Chaucer and Gower.—That there was for a time a mutual admiration between Chaucer and Gower, is shown by their allusion to each other. In the penultimate stanza of the Troilus and Creseide, Chaucer calls him "O Morall Gower," an epithet repeated by Dunbar, Hawes, and other writers; while in the Confessio Amantis, Gower speaks of Chaucer as his disciple and poet, and alludes to his poems with great praise. That they were at any time alienated from each other has been asserted, but the best commentators agree in thinking without sufficient grounds.

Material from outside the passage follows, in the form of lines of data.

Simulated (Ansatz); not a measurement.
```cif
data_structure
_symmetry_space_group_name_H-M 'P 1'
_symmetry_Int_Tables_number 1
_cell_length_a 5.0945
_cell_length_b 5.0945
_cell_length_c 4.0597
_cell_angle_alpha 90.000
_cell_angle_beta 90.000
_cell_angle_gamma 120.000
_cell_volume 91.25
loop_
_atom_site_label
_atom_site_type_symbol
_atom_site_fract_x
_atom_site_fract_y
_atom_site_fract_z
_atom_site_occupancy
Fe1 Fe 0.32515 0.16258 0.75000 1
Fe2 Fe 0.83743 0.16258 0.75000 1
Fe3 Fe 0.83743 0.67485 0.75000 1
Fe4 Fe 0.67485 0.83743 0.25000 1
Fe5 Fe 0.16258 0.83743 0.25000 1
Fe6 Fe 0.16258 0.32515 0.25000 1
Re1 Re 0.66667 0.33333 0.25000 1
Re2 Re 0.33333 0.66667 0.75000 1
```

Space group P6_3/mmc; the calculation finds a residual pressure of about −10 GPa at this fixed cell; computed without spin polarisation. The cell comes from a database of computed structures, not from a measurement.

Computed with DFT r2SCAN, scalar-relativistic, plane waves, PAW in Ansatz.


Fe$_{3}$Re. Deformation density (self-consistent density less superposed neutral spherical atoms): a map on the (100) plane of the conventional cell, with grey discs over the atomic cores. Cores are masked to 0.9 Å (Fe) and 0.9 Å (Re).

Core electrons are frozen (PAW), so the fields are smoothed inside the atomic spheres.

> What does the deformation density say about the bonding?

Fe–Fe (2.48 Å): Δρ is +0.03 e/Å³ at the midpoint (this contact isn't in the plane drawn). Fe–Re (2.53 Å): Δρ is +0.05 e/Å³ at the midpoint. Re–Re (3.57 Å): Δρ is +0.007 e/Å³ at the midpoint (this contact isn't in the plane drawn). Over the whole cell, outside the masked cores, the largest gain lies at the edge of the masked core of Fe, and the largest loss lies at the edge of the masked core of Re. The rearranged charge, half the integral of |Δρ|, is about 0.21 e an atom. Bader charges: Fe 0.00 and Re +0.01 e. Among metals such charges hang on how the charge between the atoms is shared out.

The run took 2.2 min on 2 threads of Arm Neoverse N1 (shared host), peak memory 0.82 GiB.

The historical teachings of Gower are easy to find. He states truths without parable. His moral satires are aimed at the Church corruptions of the day, and yet are conservative; and are taken, says Berthelet, in his dedication of the Confessio to Henry VIII., not only out of "poets, orators, historic writers, and philosophers, but out of the Holy Scripture"—the same Scripture so eloquently expounded by Chaucer, and translated by Wiclif. Again, Gower, with an eye to the present rather than to future fame, wrote in three languages—a tribute to the Church in his Latin, to the court in his French, and to the progressive spirit of the age in his English. The latter alone is now read, and is the basis of his fame. Besides three poems, he left, among his manuscripts, fifty French sonnets, (cinquantes balades,) which were afterward printed by his descendant, Lord Gower, Duke of Sutherland.

Gower's Language.—Like Chaucer, Gower was a reformer in language, and was accused by the "severer etymologists of having corrupted the purity of the English by affecting to introduce so many foreign words and phrases;" but he has the tribute of Sir Philip Sidney (no mean praise) that Chaucer and himself were the leaders of a movement, which others have followed, "to beautifie our mother tongue," and thus the Confessio Amantis ranks as one of the formers of our language, in a day when it required much moral courage to break away from the trammels of Latin and French, and at the same time to compel them to surrender their choicest treasures to the English.

Gower was born in 1325 or 1326, and outlived Chaucer. It has been generally believed that Chaucer was his poetical pupil. The only evidence is found in the following vague expression of Gower in the Confessio Amantis:

And greet well Chaucer when ye meet
As my disciple and my poete.
For in the flower of his youth,
In sondry wise as he well couth,
Of ditties and of songes glade
The which he for my sake made.

It may have been but a patronizing phrase, warranted by Gower's superior rank and station; for to the modern critic the one is the uprising sun, and the other the pale star scarcely discerned in the sky. Gower died in 1408, eight years after his more illustrious colleague.

Other Writers of the Period of Chaucer.

John Barbour, Archdeacon of Aberdeen, a Scottish poet, born about 1320: wrote a poem concerning the deeds of King Robert I. in achieving the independence of Scotland. It is called Broite or Brute, and in it, in imitation of the English, he traces the Scottish royal lineage to Brutus. Although by no means equal to Chaucer, he is far superior to any other English poet of the time, and his language is more intelligible at the present day than that of Chaucer or Gower. Sir Walter Scott has borrowed from Barbour's poem in his "Lord of the Isles."